Schmidt worked until the very end to help free Khodorkovsky from his unlawful imprisonment in an impressive demonstration of his convictions.  Pavel Khodorkovsky commented, “Schmidt clearly knew that he was confronting a spectre of bygone Gulag years that dragged his family apart decades earlier, yet repeated again and again: ‘I want to live to see the day when Mikhail Khodorkovsky is set free.’ He sustained us, and we held on – and for that we are indebted to him.”

Having spent a long career defending dissidents, political prisoners, and others facing persecution, the loss of Yuri Markovich has been mourned by many.

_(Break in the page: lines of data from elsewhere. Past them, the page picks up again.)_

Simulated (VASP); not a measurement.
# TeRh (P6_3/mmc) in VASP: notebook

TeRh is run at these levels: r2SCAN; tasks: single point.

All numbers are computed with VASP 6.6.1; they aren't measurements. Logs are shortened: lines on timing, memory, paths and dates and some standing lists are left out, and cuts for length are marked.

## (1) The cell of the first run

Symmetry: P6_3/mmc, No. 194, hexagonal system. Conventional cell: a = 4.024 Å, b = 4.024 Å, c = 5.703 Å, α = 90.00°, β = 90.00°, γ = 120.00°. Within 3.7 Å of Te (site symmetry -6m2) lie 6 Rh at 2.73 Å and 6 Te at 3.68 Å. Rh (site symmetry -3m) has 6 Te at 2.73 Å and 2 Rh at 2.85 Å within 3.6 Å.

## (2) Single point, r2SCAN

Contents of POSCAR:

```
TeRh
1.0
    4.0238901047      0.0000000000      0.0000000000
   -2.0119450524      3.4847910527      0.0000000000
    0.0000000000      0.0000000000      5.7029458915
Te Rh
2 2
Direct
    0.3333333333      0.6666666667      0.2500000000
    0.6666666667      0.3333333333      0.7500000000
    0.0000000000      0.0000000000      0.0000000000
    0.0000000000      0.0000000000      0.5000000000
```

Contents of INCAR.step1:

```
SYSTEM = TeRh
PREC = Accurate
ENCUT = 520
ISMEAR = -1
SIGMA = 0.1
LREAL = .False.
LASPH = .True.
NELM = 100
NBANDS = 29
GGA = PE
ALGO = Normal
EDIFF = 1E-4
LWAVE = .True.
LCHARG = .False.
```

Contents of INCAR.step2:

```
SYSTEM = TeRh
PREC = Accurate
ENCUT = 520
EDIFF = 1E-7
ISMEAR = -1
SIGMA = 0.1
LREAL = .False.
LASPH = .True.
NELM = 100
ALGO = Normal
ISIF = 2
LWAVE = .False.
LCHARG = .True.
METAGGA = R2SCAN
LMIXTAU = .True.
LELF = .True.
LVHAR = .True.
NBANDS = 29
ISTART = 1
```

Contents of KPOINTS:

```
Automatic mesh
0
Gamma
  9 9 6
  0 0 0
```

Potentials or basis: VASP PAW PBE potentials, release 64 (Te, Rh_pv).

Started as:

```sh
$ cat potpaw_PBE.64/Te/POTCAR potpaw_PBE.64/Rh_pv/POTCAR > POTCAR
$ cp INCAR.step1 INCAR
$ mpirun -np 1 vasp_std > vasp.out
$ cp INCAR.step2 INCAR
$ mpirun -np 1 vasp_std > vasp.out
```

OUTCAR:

Schmidt graduated in 1960 from the Leningrad State University Faculty of Law and became a member of the Leningrad City Bar. As the Soviet Union was unravelling, in 1991 he formed the Russian Committee of Lawyers in Defence of Human Rights. In 1997 he was named Lawyer of the Year and received Russia’s prestigious Femida Award. In 1999 the International League for Human Rights bestowed upon Schmidt an honour for those having ”courageously defended the rights of others, facing persecution themselves.” In 2010 Schmidt was awarded the Dr Rainer Hildebrandt Medal, an international human rights award in recognition of extraordinary, non-violent commitment to human rights. In 2012 Schmidt received the Commander’s Cross of the Order of Merit of the Federal Republic of Germany, for his long commitment to achieving the rule of law in Russia, as well as his international recognition as a defender of human rights.

The U.S. organisation Human Rights Watch published a eulogy, remarking that Schmidt was “a deeply principled, unrelenting fighter for human rights and one of the most respected voices in Russia’s human rights movement.”

In a statement published on their website, the German-Russian Exchange stated “It is the parting from a great upright man who first in the Soviet Union then in Russia protected the law due to an internal want and with tireless commitment, highest authenticity and professionalism.”

Lastly, Mikhail Khodorkovsky issued a statement commemorating him, commenting, “Yuri Markovich supported me greatly – not only as a lawyer, but also as a human being, someone who himself had been through much in his life and who knew people of the kind one can look up to as role models. I am never going to forget the long talks he and I had. (…) I hope that I will be able to manifest the same kind of courage when my time comes. At least I have an example to follow in my life.”